Using FOIA to verify FOIA: 2008 to 2015 Department Deviations to Evaluate FOIA Averages and Forecast the Future

Description:

FOIA is used to help the general public gain access to government documents and information. Many reporters and scholars have feared that the performance of FOIA has gotten worse over the years. By looking at the annual FOIA summaries released from the Department of Justice and raw data from the years 2008 to 2015, a comparison and analysis can be done to check the FOIA reports. This is important because it enables one to verify the performance of a government act that is there to provide verification, transparency and accountability to the government. It also allows one to test the legitimacy of predictions made by scholars and journalists to the declining nature of FOIA. This project uses raw data on FOIA to analysis these questions. The project also contains a data management plan and my code to showcase a standardized work flow in order to promote open sharing, reuse, reproducibility and preservation.
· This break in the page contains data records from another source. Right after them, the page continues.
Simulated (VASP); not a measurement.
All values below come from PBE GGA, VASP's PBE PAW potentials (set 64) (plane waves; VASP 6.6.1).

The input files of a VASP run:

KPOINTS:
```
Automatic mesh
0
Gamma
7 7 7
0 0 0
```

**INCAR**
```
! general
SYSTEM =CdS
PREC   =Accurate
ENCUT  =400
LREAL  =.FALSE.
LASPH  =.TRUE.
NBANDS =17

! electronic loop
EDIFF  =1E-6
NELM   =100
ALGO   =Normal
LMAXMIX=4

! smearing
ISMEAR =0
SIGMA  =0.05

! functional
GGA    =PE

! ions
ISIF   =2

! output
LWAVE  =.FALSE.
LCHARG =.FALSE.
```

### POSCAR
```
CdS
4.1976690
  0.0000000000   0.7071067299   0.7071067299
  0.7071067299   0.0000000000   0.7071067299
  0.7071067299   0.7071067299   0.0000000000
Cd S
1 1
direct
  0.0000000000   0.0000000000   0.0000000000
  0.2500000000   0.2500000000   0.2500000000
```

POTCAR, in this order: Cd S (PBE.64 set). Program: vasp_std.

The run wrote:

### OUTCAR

Project from: Pratt Institute, INFO 628: Data Librarianship

Poster Presentation, INFO 628, Amber Pasiak

Methods

I began this project by attempting to decipher if there was a statistical significance between the time taken for full FOIA requests released between former President Obama and current President Trump. A quantitative analysis of this kind could not be completed due to time constraints and the raw data available. Instead, this project used R Studio and Tableau to look at two specific departments between the years 2008 to 2015, to investigate trends in comparison to FOIA averages. By investigating these two departments and comparing them to the whole, I was able to use FOIA data to check the FOIA summary report and make a calculated prediction for the future.

The data used is from the open access website Kaggle. The dataset is in the public domain and is owned by the Department of Justice.

For this project, along side analysizing data, I also conducted research on government documents, FOIA and cause and effect of FOIA release differences.

After completing the research and analysis I created a Data Management Plan, although some of the tasks outlined were not completed, the plan showcases my understanding of best practices for. open data and continued research.

My Role

I am the sole creator of this project.

Learning Outcome Achieved

Technology

Rationale

This project shows my understanding of multiple programming languages and effective use of them. I was able to locate, download and analyze an open data set. With this, I used a variety of digital tools to organize the data set, promote its future access, retrieval and use through a Digital Management Plan and create visualizations of the information found. This project exemplifies my troubleshooting skills as well as my use of digital tools and resources.

Download and explore materials here:

Paper Download

Code & RMD (Word Version)Download

Data Management Plan:

Data Collection – Data collected from government websites, such as FOIA.gov, and open data websites, such as Kaggle. The data available for this project is open to the public. Future projects can collect data also from these sites but must be mindful of variables used in terms of project comparison.

Forms and Formats – The relevant information will be downloaded as a csv. file in order to be compliant for exporting and importing into RStudio as well as other programs. File names will be in YYYY-MM-DD__INFO format. The workflow will also be clean and organized in a manner that will be conducive to sharing.

Data storage, management and preservation – The raw and analyzed data will ideally be saved with the 3-2-1 preservation rule, although it will most likely just be 2 separate locations. Files will be saved on a hard drive using R Markdown and in an online cloud or database. Possibilities for a DOI for archiving and preservation purposes are being considered.

Metadata – Through the R Markdown file I would like to include presidential information, department information, linked data to the websites that supplied the raw data, and my analysis of the findings. I would also like to create a README or TXT file that contains pertinent information about the data and how it was collected. The codebook will also be in a TXT file and also in the R Markdown file. Visualizations will also have all relevant information for most arcuate reading to public.

Sensitive Data – N/A

Data Sharing – As the raw data is already open to the public, my analysis and process would be what is available to share. I will use Google Drive in order to make the data discoverable and reusable. As stated above, I will also make sure that all files are created and saved with the proper file name for easy sharing. All future data for comparison and analysis should follow the same guidelines.